The number of potential consumers in the U.S. is expected to increase by 12 million over the next five years, Nicolas Hieronimus, L’Oréal’s chief executive officer, shared during a recent analyst meeting.
So to mine that opportunity, L’Oréal is spending — a lot. Last week, the company unveiled its newest research and innovation center in Clark, N.J., a $160 million, 250,000-square-foot hub that is the company’s largest R&D facility outside of its home country, France. As well, Maxime de Boni, previously vice president of research and innovation for China and North Asia, has been named president of R&I for L’Oréal in North America, and will oversee the operation.

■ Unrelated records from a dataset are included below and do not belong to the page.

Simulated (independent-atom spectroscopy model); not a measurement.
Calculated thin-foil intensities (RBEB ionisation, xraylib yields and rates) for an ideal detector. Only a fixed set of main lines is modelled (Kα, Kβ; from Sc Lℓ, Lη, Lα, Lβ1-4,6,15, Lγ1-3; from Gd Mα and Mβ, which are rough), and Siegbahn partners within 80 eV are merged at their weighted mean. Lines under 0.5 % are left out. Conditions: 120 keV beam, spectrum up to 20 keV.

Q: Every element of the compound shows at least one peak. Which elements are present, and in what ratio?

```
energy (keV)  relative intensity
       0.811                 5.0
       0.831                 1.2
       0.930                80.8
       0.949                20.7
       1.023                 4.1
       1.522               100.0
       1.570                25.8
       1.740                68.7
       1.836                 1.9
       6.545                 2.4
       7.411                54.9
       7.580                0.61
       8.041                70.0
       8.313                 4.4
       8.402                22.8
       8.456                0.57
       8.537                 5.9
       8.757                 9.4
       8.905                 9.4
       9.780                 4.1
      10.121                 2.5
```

“We are opening a new era and chapter of innovation,” said Barbara Lavernos, deputy CEO of L’Oréal, in an exclusive interview with WWD. “The U.S. is the first beauty market in the world and our first market. It is the home country of so much creation,” she continued, noting that 18 of L’Oréal’s global stable of 40 brands are U.S.-founded and based.
Inside L’Oréal’s new research lab.
Paul Burk
“The level of science and technology here is at the utmost level,” Lavernos said, adding that the diversity of the population creates an ongoing stream of new possibilities for both business and research.
“There are so many skin tones, so many hair types. It is a country of hybridization. You have the highest diversity and the highest level of expectations,” said Lavernos. “So for us, the U.S. is certainly the most challenging country on earth.”
Hair color is one such example. As very dark hair colors become the norm in the majority of the population, L’Oréal has been focused on improving options in black hair coloration. “There are 50 shades of nuance — you can have different reflections, maybe blue or caramel,” said Lavernos. “It is a hair type that has a lot of porosity and frizziness, so we have labs dedicated to making the best colorants in terms of long-lastingness, but also the color nuances. We’re working on next-generation color products that will not just condition but also have the capacity to reduce frizz.
“So something that might seem a little boring — black hair colorants — is not,” she continued. “You see how many opportunities there are to move the needle in terms of innovation, of science, of color, of care and of new gestures. And that’s just one example.”
Barbara Lavernos
Sophia Spring/WWD
Another key area of focus for L’Oréal’s R&I efforts is the impact of longevity on self care and beauty. Lavernos’ goal is to transform beauty products from being reactive to preventive, and earlier this year, the company introduced the Longevity AI Cloud, a map of 267 biomarkers that enable them to target the root causes of aging in an integrative way.
“We’re at the stage where we will pivot skin care into longevity skin care with a concept called AIR: anticipate, intercept, reset,” Lavernos said. “It is a new era in terms of skin care, and in late 2026, we will introduce similar technology for the scalp to intercept the phenomenon of thinning hair and hair loss.”
The new facility was designed to enable cross-functional collaboration and accelerate innovation. It includes a 26,000 square-foot modular laboratory, a consumer center for product testing (complete with salon, spa and sauna) which can accommodate up to 400 consumers daily, and an on-site mini factory to scale final formulations before full-scale production.
Solar panels on the roof and above the parking lot will provide the bulk of energy for the facility.
The vast space is divided into “neighborhoods,” each named after a New Jersey town that was home to a transformational breakthrough, such as Menlo, where Thomas Edison lived and set up his laboratory. “Normally labs are cold — but we are in beauty,” said Lavernos. “We wanted color, vibrancy, playfulness, a lot of branding with many expressions of beauty.”
What makes the space truly unique, though, is that it is located just on one floor, with the goal of enabling employees from all different areas to interact and cross-pollinate ideas. “You may be a makeup researcher, but your neighbor on the bench might be in skin care,” said Lavernos. “We’ve created flows that oblige people to interact. When you are in formula development you have interactions with ingredient advanced research scientists. If you make something at your bench, you can immediately go to the evaluation room, interact with consumers and packaging designers and get feedback. It is our belief that the best innovations starts when you have not one vector, but when you have the intersection of expertise.”